‘We Are So Beautiful’: A Jewish Response to White Supremacism

Living a Jewish life is rich, meaningful and joyful. It is a wonderful way to respond to the violence and lies of antisemitism. And it is healing.

“I wish you could see yourselves right now, because you are all so beautiful.”

Those were the first, unscripted words that came to me six months ago after the massacre at the Tree of Life synagogue in Pittsburgh, which came to me as I looked out over a sanctuary full of Jews and beloved family members, friends and allies who had come together for a vigil at the community I serve in Seattle. Although it was a sad occasion, more than anything I was filled with a deep feeling of love for the people before me. So I opened my words that night by trying to reflect back the beauty of the neshamot (souls) gathered there in that room to grieve, cry, sing, remember and just be together.

Antisemitism is, among other things, an attempt to make us and others believe lies about ourselves. And while most of us are too smart and self-confident to fall for the lies, the truth bears repeating, at least during moments like this (and probably a lot more often). So, in the wake of yet another white-supremacist shooting at a synagogue, here goes:

The truth is that being Jewish is a sublimely beautiful gift! Connecting with, nourishing, deepening and growing my Jewish roots has been a profound blessing that has transformed me in the best ways I can imagine. When I think about the choices I have made to opt in to more and more Jewish learning, community and practice in my life, I am moved to tears…tears of gratitude. To participate in transnational conversations spanning millennia with other readers, living and dead, of the same sacred texts; to experience the textures and rhythms of days, weeks, months and years that are not defined by the exigencies of the market or the demands of a job; to feel our souls rising up within us as we sing words hundreds or thousands of years old to new melodies; to feel a constant, ancient pull to stand with the outsider because we feel ourselves to have been outsiders since Egypt; to have access to spiritual technologies thoughtfully developed over millennia that cultivate gratitude, awe and a sense of our place in the world; to feel part of a transnational, multicultural, multilingual, multiracial people spread across the globe; to have occasions and structures that bring us together in authentic community to eat, learn, celebrate, support each other and organize (in an era where the term “community” is applied to all sorts of things that aren’t, including, to cite one preposterous example, “the intelligence community”), these are all gifts of incomparable value.

When viewed from this place of deep love for and pride in Jewishness, the utter absurdity and pathetic nature of white nationalism becomes clear. The fantasies that white nationalists repeat about us are so distant from the beautiful tapestry that is Jewish life, culture and religion, as to be their opposite. Their fantasies are unmasked as a sick joke.

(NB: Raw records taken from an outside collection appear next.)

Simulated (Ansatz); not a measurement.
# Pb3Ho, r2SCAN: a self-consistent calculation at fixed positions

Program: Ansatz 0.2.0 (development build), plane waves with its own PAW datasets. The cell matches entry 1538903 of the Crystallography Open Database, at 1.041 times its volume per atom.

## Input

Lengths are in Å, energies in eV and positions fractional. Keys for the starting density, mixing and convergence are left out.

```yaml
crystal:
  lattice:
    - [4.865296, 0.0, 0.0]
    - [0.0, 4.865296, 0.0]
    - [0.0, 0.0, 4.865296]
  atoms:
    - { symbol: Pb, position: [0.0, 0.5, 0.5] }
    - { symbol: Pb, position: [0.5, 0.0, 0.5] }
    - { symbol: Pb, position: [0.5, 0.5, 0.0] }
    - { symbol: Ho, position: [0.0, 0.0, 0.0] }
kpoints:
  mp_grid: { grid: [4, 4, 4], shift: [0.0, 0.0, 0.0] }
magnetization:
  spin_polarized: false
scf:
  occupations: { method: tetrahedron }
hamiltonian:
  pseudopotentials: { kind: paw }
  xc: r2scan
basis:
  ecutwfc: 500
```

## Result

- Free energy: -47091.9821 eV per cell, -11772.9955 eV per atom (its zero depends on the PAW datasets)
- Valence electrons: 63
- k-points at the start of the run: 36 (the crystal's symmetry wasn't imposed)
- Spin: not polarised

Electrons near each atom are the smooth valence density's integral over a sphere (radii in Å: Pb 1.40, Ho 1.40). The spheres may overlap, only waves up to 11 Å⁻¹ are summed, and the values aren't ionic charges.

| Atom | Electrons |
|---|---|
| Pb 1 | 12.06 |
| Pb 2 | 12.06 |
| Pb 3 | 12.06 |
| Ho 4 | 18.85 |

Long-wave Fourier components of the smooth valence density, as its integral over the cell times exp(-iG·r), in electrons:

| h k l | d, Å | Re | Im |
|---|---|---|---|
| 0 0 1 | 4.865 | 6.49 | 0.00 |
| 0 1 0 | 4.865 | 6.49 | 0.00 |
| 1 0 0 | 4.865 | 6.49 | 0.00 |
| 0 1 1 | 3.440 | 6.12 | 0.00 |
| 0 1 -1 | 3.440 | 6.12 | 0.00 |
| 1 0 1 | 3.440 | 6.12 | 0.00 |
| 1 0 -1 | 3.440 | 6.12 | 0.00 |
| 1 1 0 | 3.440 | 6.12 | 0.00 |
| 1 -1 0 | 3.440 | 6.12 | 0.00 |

At times like this, confronted with another tragedy, face to face with a sick ideology we usually try to ignore, most of us have a healthy desire to do something. Among the things we can do in the face of this pathetic yet dangerous sickness called white nationalism is to dig deeper into our own cultures. We can disavow the self-hatred they try to project onto us—for truly, at the end of the day, it is they who hate themselves for the violence they’ve done to all of us and to their own souls. We can live in to how wonderful it is to be Jewish; and/or Native American, Black, Latino, Asian, Roma, Queer; and/or Scottish, Irish, Italian; and/or whatever we are. We can embrace, learn about and practice our culture(s), traditions, religion and communities. We Jews can show up to synagogues and informal Jewish communities of all kinds, to Jewish social and environmental justice organizing efforts, to the growing number of Mizrahi and Sephardi and Ashkenazi cultural and linguistic activities, to a new crop of Jewish learning and spiritual and musical gatherings. And we can create our own. We can learn about our diverse Jewish histories, and we can live our own versions of Jewishness in the present.

We truly live in an era of a breathtaking range of opportunities to be Jewish and express Jewishness. Taking advantage of them is a fitting and important response to antisemitism. But more importantly, it’s a huge gift to ourselves.

America has afforded most Jews the opportunity to become whoever we want to be, to recreate ourselves. Though the specter of antisemitism seemed more distant here, both temporally and geographically, we always knew it was lurking. With that specter in the back of our minds, we often used our newfound freedom to become less noticeably Jewish, often to the point that our Jewishness was less noticeable even to ourselves. Sometimes, we even believed a little bit of the falsehood that antisemitism told about us; we internalized the oppression. But these responses have not served us well, as they have not appeased the anti-Semites nor made anti-semitism disappear, as the recent surge of anti-semitic violence has shown.

And we’ve lost some of ourselves in the process. Now it’s time to use our freedom to reclaim our Jewishness. It’s time to become our most beautiful Jewish selves.